“We shall not cease from exploration
And the end of all our exploring
Will be to arrive where we started
and know the place for the first time.”
-T.S. Eliot
In four lines, this stanza tells the story of Sakkie Mouton. Sakkie grew up on a wine farm about two miles from the small West Coast town of Vredendal. After a degree in viticulture and oenology from Elsenburg, he went on a five-year hemisphere hopping journey to work in cellars around the world. He jetted off to Sonoma to intern at Dry Creek, to Auckland to work at Babich, and to Oregon to get a feel for co-ops at the Carlton Winemakers Studio. After spending years furthering the stories of these famed wine regions, he was drawn back to the Cape with the burning conviction to tell the story of his home, the obscure, rural West Coast.

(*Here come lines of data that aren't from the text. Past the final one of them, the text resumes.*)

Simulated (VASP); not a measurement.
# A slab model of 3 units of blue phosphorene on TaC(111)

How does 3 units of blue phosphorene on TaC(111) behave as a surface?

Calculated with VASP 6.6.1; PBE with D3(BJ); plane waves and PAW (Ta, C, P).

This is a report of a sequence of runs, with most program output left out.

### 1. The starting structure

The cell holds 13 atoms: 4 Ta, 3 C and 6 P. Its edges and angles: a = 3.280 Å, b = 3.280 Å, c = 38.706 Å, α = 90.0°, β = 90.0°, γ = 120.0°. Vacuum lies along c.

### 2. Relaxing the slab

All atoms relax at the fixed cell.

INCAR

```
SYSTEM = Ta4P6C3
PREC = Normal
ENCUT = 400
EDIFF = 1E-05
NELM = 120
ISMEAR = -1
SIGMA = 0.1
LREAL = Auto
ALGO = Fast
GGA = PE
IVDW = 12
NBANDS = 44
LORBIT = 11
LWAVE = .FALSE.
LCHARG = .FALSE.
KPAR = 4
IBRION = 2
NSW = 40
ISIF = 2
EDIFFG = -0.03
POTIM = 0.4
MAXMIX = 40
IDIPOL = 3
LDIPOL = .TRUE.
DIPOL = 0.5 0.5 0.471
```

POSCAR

For Sakkie, that identity is all about what makes the West Coast “lekker.” Sakkie’s wines grow on decomposed sandstone vineyards a five-hour drive up the coast from Cape Town. This is a largely unknown land on the South African wine map; it’s a rugged, maritime terroir with stalwart vines and fierce, cool coastal winds that moderate the warm temperature. “In Koekenaap,” writes Greg Sherwood, MW, “the people are as hardy as the vines, but both are equally generous and expressive when handled correctly.”
Sakkie’s wines seem to ride along a cool Atlantic wave; low pHs are set against a broad, saline frame. The winemaking is straightforward – native yeast, a mix of stainless steel and old oak, no fining or filtering. The only addition is sulfur, which is a tool he wields intelligently. Sakkie’s “why” is telling the story of his home through wine, and it’s one that he is accomplishing with a mastery rarely seen so young. He’s without a doubt one of the Cape’s brightest rising stars.